A bond swap is a tax and investment strategy whereby an investor sells a bond that has declined in value and simultaneously purchases a substantially similar bond with the proceeds from the sale.

Why?

If an investor plans to use the proceeds of the bond sale to purchase a substantially similar bond, why not just hold the existing bond? The reason is purely strategic. By engaging in this type of transaction, the investor generates a tax loss. This artificially generated tax loss can be used to offset capital gains and ordinary income without altering the general composition of the taxpayer's investment portfolio.

Here's How It Works:

Step 1: investor sells a bond that has declined in value.
Step 2: investor simultaneously purchases a bond with substantially similar attributes in terms of principal amount, yield, and recovery period.
Following this transaction, the investor continues to own a bond with substantially similar investment characteristics and also holds a tax loss that can be used to reduce his or her income tax liability. The tax loss realized on this transaction can be used to offset capital gains realized on other investments. In addition, to the extent the loss exceeds capital gains, it can be used to offset up to $3,000 of ordinary income. SeeInternal Revenue Code §1211(b). Any loss beyond that can be carried forward and used to offset capital gains and ordinary income in future tax years. SeeInternal Revenue Code §1212(b).

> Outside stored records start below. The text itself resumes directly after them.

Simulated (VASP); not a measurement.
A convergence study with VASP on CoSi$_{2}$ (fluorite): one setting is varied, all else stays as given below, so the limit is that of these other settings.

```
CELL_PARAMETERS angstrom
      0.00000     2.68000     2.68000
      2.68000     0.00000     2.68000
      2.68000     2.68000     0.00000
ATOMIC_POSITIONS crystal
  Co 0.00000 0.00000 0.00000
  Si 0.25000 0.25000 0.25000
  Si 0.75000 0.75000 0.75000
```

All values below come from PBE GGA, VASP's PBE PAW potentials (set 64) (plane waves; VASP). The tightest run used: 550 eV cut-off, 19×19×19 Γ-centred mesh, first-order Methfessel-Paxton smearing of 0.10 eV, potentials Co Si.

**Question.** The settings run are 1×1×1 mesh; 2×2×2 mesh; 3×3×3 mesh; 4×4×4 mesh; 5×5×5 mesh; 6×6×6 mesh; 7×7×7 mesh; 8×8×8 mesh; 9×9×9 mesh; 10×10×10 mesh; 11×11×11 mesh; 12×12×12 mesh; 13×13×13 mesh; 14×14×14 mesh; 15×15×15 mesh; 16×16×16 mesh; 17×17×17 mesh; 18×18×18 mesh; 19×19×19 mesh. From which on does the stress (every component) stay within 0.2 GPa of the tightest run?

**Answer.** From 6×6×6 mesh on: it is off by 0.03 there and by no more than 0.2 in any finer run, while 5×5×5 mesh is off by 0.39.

IRS May Challenge Bond Swap Transactions Under 2010 Legislation.

Investors have been engaging in bond swap transactions for years in order to trigger tax losses without altering their overall economic positions, and this practice has generally been accepted by the IRS. Moreover, the United States Supreme Court has seemingly endorsed this tactic. See Cottage Savings Association v. Commissioner (upholding mortgage loan swaps by banks to realize tax losses). But recent additions to the Internal Revenue Code have raised questions about the continued propriety of this tax and investment strategy.

In 2010, Congress codified the common law economic substance doctrine in Section 7701(o) of the Internal Revenue Code. Under the economic substance doctrine, tax benefits are denied if the transactions giving rise to the benefits lack economic substance apart from tax considerations. Pursuant to Section 7701(o)(1), in cases where the economic substance doctrine is relevant, a transaction shall be treated as having "economic substance" only if: (1) the transaction meaningfully changes the taxpayer's non-tax economic position; and (2) the taxpayer has a substantial non-tax purpose for entering into the transaction.

Because the bonds swapped are substantially similar and because the sole purpose of a bond swap is to create tax losses without changing the investor's overall financial position, this type of transaction is subject to challenge under this new legislation.

Bond Swaps Probably Remain Acceptable Despite 2010 Legislation.

Notwithstanding the 2010 codification of the economic substance doctrine, bond swaps probably remain safe tax and investment strategies.

First, in order for the IRS to invoke Section 7701(o) to challenge a bond swap transaction, the statute requires that the economic substance doctrine be "relevant" to the challenged transaction. Based on the pertinent case law, the economic substance doctrine is arguably irrelevant to a bond swap transaction. Indeed, in Cottage Savings, the Internal Revenue Service raised the economic substance doctrine in opposition to a bank's mortgage swap transaction, but the Supreme Court declined to apply the doctrine. Moreover, the Supreme Court seemingly rejected the relevance of the economic substance doctrine in swap transactions when it stated that, "a much less demanding and less complex test" is required.

Additionally, even if the economic substance doctrine is relevant to bond swap transactions, this type of transaction arguably possesses economic substance and business purpose apart from tax considerations in the sense that, although similar, the two debt instruments differ in the sense that they represent different debt obligations and have different issuers. Moreover, swap transactions have substance beyond the tax considerations in the sense that the swap itself is a mere component of a larger transaction of deriving a desired rate of return on the overall investment portfolio.